It gave the information in a quarterly trading update to the Australian Securities Exchange published on Friday. The document selectively cited data from the period. Donaco stated its group earnings before interest, tax, depreciation and amortisation (EBITDA) in the first three months of the calendar year fell to AUD10.82 million from AUD11.03 million, a decrease of about 1.9 percent. The firm’s financial year ends on June 30.

“The result was driven by higher group revenues and tighter management of corporate costs,” the company told the ASX.

Donaco runs the Star Vegas Resort and Club in Poipet, Cambodia, which targets players from nearby Thailand – a country that does not have licensed casinos – and the Aristo International Hotel in Vietnam, which mainly caters for players from the neighbouring Chinese mainland, a jurisdiction which likewise does not have licensed casinos.

Donaco’s net revenue in the period from January 1 to March 31 at the Star Vegas business grew to THB439.6 million (US$13.74 million) from THB437.1 million a year earlier, but property-level EBITDA there fell to THB197.6 million from THB264.6 million.

“Higher gross gaming revenue from table games was offset by higher junket commissions and profit-sharing costs, and lower slot-machine revenue,” the update said.

VIP turnover at Star Vegas “increased during the March 2019 quarter to THB20.3 billion, compared to THB18.52 billion in March 2018, driven by the addition of new junket groups as management rebuilt the VIP gaming business,” said the firm.

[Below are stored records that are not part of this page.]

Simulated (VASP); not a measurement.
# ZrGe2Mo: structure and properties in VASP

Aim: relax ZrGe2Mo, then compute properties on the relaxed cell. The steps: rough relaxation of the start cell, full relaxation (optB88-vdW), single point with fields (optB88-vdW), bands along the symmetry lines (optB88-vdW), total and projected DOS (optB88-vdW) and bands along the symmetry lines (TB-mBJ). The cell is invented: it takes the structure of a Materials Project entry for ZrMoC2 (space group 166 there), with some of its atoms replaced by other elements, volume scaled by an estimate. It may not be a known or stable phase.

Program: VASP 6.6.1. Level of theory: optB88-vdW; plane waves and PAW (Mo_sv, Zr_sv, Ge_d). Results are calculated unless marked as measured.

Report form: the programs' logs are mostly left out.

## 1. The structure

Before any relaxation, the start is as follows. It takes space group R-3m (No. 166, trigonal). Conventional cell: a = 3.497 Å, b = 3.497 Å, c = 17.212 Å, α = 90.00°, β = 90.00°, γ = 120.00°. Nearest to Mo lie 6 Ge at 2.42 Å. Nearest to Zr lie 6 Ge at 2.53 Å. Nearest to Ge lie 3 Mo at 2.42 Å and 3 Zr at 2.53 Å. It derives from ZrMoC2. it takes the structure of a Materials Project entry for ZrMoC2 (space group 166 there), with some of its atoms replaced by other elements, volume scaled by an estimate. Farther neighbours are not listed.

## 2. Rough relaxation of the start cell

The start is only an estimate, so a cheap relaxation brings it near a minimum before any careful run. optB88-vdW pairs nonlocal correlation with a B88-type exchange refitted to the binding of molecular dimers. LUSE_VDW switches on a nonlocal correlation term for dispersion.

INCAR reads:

“Main-hall turnover almost tripled to THB64.6 million over the same period, following the introduction of new mass-market tour groups, primarily from Thailand,” it added.

Calendar first-quarter net revenue at the Aristo International Hotel shrank to US$4.5 million from US$4.6 million a year earlier, but property-level EBITDA there was a steady at US$2.3 million, the same as a year earlier. The update said the result was due to tight control of costs.

“The Aristo business recorded a lower rolling chip turnover of US$294.1 million over the March 2019 quarter, compared to US$368.1 million in the March 2018 quarter, as management continued to rebuild the VIP business,” the filing stated. “Junket commissions were reduced by 40 percent.”

Loss, Joey Lim, share dealings

Last month, Donaco announced it had narrowed its fiscal first-half loss, but blamed its interim AUD36.8-million deficit on an impairment charge related to its casino operations in Cambodia. For the full-year 2017-18, Donaco made a loss after tax of AUD124.5 million.

Donaco is engaged in a dispute with several Thai businessmen that formerly owned the Star Vegas assets in Poipet. Donaco says the trio of Thais is running two competing casinos in violation of a valid agreement. The company has taken the dispute to arbitrators and courts in several jurisdictions.

Friday’s update mentioned what Donaco called a “strategic review process” for its business. The firm said it had planned to complete that in March, but the work had been delayed because of events surrounding a 27.25 percent stake in the company, that had recently changed hands.

In March it emerged that certain shares in Donaco linked to the Lim family – namely about 224 million units of stock – had come into the hands of receivers. Donaco said in a filing that the transfer of the shares might also be regarded as a “change of control” under the terms of a loan agreement with Taiwan’s Mega International Commercial Bank Co Ltd – a lender to Donaco.

In mid-December, Donaco told the ASX it was considering what to do about a US$39.9-million debt to the bank, secured against the assets of Star Vegas.

Joey Lim Keong Yew was the chief executive and managing director of the company until March 19 when his employment was terminated “with immediate effect”. Mr Lim, a scion of the family that founded Malaysia’s casino conglomerate Genting, had been on sick leave since December 6, dealing with “health and personal matters”. During his absence, his brother, non-executive director Ben Lim Keong Hoe, stepped in as acting CEO.

According to the firm’s report for the financial year to June 30, filed in October, Mr Joey Lim and his brother controlled 41.13 percent of Donaco as of that date.